Contractual Agreements Protecting Trade Secrets
A contract limiting a party from competing with a business after termination of employment or completion of a business sale. Found in some business contracts, noncompete agreements are designed to protect a business owner's investment by restricting potential competition. Generally, businesses pursue these agreements in two instances: when hiring new employees, or when purchasing an established business. The noncompete agreement is a form of restrictive covenant, a clause that adds limitations to the employment or sale contract. These agreements protect the business by restricting the other party from performing similar work for a specific period of time within a certain geographical area. First used in the nineteenth century, and common today in certain professions, noncompete agreements sometimes have an uncertain legal status. Courts do not always uphold them. Generally, courts evaluate such clauses for their reasonableness to determine whether they constitute an unfair restraint on trade.
One way to protect against the disclosure of trade secrets is by written agreement to maintain the secret nature of the information. A party could have contractual remedies available in additional to the remedies potentially available under the state’s version of the UTSA.
Example: Consider again Ted’s potential meeting with Gnarly-Sellargesum. In order to protect himself, Ted might condition the meeting on Gnarly-Sellargesum’s willingness to sign a non-disclosure agreement. Such agreements are basically promises not to disclose information learned for some specific period of time. To the extent that Ted could enforce this contract in a court of law, Gnarly-Sellargesum would be prevented from selling Ted’s idea to another company.
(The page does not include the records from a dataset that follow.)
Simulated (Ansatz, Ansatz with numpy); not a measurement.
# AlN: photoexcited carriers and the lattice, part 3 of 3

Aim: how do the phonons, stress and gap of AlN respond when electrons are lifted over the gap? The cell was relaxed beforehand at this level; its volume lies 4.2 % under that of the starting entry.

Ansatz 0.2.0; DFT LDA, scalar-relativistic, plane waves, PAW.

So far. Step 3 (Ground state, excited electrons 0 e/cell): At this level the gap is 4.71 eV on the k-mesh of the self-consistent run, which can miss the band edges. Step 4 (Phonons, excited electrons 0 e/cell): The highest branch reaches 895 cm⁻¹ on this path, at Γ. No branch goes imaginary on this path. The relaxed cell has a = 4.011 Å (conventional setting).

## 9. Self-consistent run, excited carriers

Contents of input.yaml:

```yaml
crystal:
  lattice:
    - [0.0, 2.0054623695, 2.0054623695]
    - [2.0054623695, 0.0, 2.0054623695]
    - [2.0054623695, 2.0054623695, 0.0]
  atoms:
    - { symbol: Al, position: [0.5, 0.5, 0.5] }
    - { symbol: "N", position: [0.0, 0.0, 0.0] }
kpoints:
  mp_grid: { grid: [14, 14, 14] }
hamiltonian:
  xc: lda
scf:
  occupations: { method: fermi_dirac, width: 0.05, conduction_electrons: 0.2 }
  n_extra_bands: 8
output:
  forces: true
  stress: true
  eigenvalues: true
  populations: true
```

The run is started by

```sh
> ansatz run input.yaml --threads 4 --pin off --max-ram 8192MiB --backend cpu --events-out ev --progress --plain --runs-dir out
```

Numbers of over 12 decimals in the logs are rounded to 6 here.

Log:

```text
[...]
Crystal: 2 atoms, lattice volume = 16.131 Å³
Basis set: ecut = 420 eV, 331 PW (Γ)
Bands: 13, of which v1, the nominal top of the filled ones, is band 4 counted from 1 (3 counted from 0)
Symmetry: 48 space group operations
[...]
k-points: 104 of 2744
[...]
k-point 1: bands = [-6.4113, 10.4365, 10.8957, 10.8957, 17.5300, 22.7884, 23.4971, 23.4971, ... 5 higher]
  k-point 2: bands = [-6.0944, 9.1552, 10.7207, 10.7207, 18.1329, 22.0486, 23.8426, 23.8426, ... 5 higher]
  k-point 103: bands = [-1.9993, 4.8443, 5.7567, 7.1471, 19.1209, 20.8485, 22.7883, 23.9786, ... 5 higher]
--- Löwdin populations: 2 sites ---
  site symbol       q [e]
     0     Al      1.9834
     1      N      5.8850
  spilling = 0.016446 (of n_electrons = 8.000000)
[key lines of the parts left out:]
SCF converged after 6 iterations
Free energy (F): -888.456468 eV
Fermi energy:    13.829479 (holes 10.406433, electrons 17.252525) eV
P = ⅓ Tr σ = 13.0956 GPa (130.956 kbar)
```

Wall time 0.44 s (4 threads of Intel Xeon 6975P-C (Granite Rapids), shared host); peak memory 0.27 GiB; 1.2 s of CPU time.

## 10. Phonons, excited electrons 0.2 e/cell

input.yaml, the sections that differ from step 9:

But Gnarly-Sellargesum is a motorcycle manufacturer and would probably prefer to make the new motorcycles itself rather than sell the idea. In this case the nondisclosure agreement would not help Ted. Instead, he would need some sort of noncompete agreement (also called a covenant not to compete). This would bind Gnarly-Sellargesum to the promise that if they do not go into business with Ted they would not use Ted’s plans to build a competing product. Again, such an agreement would bind the parties for a limited time.
Most often, contracts will contain both types of agreements.
Example: Years before coming up with his design, Ted had gone to work in a motorcycle shop owned by Josh. One condition of employment was signing an agreement not to disclose trade secrets to others and not to use any such trade secrets to complete with Josh during employment and for 2 years following employment.
As noted earlier, protecting secrets is a balancing act just like those involved in other areas of intellectual property law. We want to protect Josh from employees who take his ideas and use them to their own advantage (whether by selling them to others or incorporating them into their own businesses). That said, we do not want to allow Josh to prevent employees from moving onward and upward. Preventing employees from using what they’ve learned on the job might make it impossible to effectively grow in their field. Similarly, preventing them from using information for a long period of time might be considered unfair. Therefore, in order to be enforceable in most states, these agreements must be reasonable in their scope.
Example: Lowell works for an education services company which asks him to sign a noncompete agreement. The agreement would prevent him from competing with the company for one year following termination of employment within 100 miles of the company’s office. Because this would prevent Lowell from earning a living in his chosen field without moving out of state, a court is likely to refuse to enforce the covenant not to compete as being unreasonable.